Tag Archives: online dating

Online daters: please, read your own profile

So here’s the topic of my post today – online daters who seem to not even know what their own profiles say. I recently got back into online dating. I’ve used several sites over the years, both the paid and unpaid sites. I’ve encountered so many profiles for which the owner seems to be clueless about what their own profile says. This is not a good way to make a first impression, assuming you’re looking for an actual relationship and not just a hook-up for the night.

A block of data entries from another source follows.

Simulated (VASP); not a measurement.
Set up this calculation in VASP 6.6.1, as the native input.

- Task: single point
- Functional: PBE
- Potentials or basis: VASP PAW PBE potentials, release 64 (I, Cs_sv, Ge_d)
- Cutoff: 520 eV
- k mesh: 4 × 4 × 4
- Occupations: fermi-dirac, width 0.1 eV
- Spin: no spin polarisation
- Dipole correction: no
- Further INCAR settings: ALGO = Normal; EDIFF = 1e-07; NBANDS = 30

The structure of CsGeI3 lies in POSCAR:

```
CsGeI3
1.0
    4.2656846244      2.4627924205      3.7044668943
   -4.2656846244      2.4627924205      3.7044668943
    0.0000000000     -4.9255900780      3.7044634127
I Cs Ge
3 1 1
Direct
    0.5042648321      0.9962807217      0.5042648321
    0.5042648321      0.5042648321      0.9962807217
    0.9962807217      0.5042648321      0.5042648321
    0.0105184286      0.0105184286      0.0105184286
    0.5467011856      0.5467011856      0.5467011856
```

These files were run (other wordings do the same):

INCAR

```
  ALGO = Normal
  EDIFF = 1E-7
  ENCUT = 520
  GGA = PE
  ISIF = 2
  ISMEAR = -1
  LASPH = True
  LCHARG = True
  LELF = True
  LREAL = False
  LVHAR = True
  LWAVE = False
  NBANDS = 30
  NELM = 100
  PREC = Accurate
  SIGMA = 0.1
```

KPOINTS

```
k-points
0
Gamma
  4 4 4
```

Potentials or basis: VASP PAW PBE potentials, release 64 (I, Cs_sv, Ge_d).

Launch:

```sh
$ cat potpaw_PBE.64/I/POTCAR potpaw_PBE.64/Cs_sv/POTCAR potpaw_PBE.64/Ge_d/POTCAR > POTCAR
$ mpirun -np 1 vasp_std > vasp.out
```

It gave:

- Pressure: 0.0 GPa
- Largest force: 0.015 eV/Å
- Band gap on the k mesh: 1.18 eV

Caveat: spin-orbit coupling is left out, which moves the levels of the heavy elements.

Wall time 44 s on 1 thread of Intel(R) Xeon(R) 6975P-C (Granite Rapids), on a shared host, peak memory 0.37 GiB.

Case in point, today I received an email from a guy who said he’d looked at my profile, found me attractive, thought we had some things in common and that he hoped to hear back from me. So I took a look at his profile. One of the first things that caught my eye was that he was a “cigar aficionado”. In the section of my profile where l list what I’m looking for, the smoking section is tagged “no way”.

That tells me that either he didn’t look at my profile very carefully, or he’s hoping that’s something I’m willing to compromise on. Since his email was worded nicely, albeit with several careless grammar errors, I decided to send him an actual reply instead of clicking on the generic, no-thanks button.

I thanked him for his email but said that I’m not interested in dating anyone who smokes. Turns out that maybe not only did he not look at my profile very carefully, but he doesn’t seem to know what his own profile says. I got a reply almost immediately in which he said, “I do not smoke. Last time I did I was on a cruise six years ago. And that was a cigar.”

Several questions start running through my mind, like – then why did you tag yourself as a “cigar aficionado”…if that’s inaccurate, what else on your profile is not true…is he trying to separate a cigar from ‘smoking’ (the way his comment was worded seemed a little strange to me)?

Normally, I would just not even reply back. But today I was feeling a little feisty. So after closing the email so I could move on, I opened it again, knowing I was going against my better judgment in doing so. But I was rather annoyed. So I sent one more reply, saying, “Okay, well your profile says you’re a cigar aficionado, so that’s what I was going off.”

I thought that would be the end of it, or that possibly he’d reply saying he hadn’t realized that was still there and that he was going to take it off since he isn’t a cigar aficionado. But no. Instead he replies again saying, “Sweet. Sorry for the confusion.” And then goes on to ask me what part of town I live in. As if the problem was solved. No mystery – he’s a cigar aficionado that doesn’t smoke.

I’m left wondering if he knows what ‘aficionado’ means, whether he actually smokes, and how serious is he? I didn’t reply this time.

If you don’t smoke, then why in the world would you want to put that on your profile? Or anything else for that matter? Although I get why people exaggerate about things like how often they visit the gym or read a book. Those are things that might impress someone. But in today’s American society, bragging about smoking isn’t generally something you do to impress people. So I find it odd that someone who doesn’t smoke would purposefully say they do.

Also, while I’m at it, please, take a minute and proofread your profiles. It’s like a resume, but instead of it being for a job that you’re probably not planning to stay at for the rest of your life, it’s for a person that you’re hoping to spend the rest of your life with. I’m not saying it needs to be completely error proof. Everyone makes mistakes and most of us have a weak spot or two in grammar (it’s commas for me). But if your profile is filled with all kinds of careless errors, it sends a message – that maybe you aren’t taking your search seriously, or that you aren’t who you say you are. If I see someone’s profile says they have a master’s degree or a PhD and yet their profile reads like it was written by someone with a seventh-grade education, I’ll close it out and move on, feeling like something just isn’t right. I also won’t acknowledge a profile that doesn’t include a picture. But that’s a topic for another day.

What bugs you about online dating? Any suggestions to make the process better?